The hens had an outing yesterday.
Owly is the first to head over to the raspberry patch.
It’s looking really good this year. The winter’s heavy snow cover gave the roots a deep soaking this spring.
There are masses of fruit, which are just beginning to blush a hint of red. Owly was disappointed to find that the berries are not yet ripe. Although chickens seem to eat everything, they will leave green fruit on the vine. Or, at least mine do, as there are plenty of other things that are better to forage for.
Owly and her friends are waiting for that moment of bursting red ripeness. As am I. Raspberries are too precious to share with the hens, They won’t be on free-ranging when it’s raspberry harvest season. Enjoy your time out now, girls!
I discuss how to manage chickens and a garden in a lecture that I’ve created for garden clubs. Check my schedule. Many clubs welcome non-members to their programs. I’m already booking into next year. If your club would like to engage me for this talk, contact me.
Terry my hens will not eat the non ripe raspberry or blackberries in my yard either.
Now, how do you keep the robins from getting them first? They sit on the fence and eye them everyday just waiting for them to turn red or black. UGH!!!
Robins aren’t such a problem, but the chipmunks are. No good solution.
Once I thought that my strawberry plants were fruitless duds until I realized the the chickens were squirming their way past my flimsy blockade. Mine eat blackberries and strawberries green. Voracious animals!
The wild birds get my strawberries. I’ve given up.
The last picture makes me think the hens were having an early 4th of July parade.
Always a bit of pomp and circumstance here :)
My Girls will eat anything and everything given half a chance, so we have a compromise. They have the bottom of the garden all year plus in the autumn/winter they also have access to my flower and vegetable beds and a small area of lawn, in spring/summer they have the other side of garden which has more lawn, a hedge line and large shrubbery which gives them lots of shade. The bottom of the garden is spare ground where I plant all the things I can’t throw out but no longer like, my compost bins, their coop and a couple of covered area’s as our winter’s can be very wet. They control my pests very well and I reward them by growing pumpkins and butternut squash for them. Pretty good life I think !!
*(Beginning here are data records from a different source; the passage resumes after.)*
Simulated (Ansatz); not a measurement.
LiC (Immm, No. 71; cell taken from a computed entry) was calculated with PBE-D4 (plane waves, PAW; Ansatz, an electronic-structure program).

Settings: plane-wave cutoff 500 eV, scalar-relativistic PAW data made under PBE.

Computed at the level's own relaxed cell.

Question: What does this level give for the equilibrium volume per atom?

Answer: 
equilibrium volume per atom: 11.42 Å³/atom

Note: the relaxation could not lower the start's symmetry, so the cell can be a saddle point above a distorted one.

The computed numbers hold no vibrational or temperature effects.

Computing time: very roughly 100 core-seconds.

Lovely to see the Girls out and about, Veronica says follow my lead……:)
Excellent system!
The first picture here is just gorgeous. What is growing up the side of the barn?
That is a climbing hydrangea. It has white blooms all summer, and it also needs pruning all summer or the vines would pry the shingles off of the coop! I love it, though. It has climbing roses intertwined, however over the winter the voles girdled the rose and so it is small and recovering.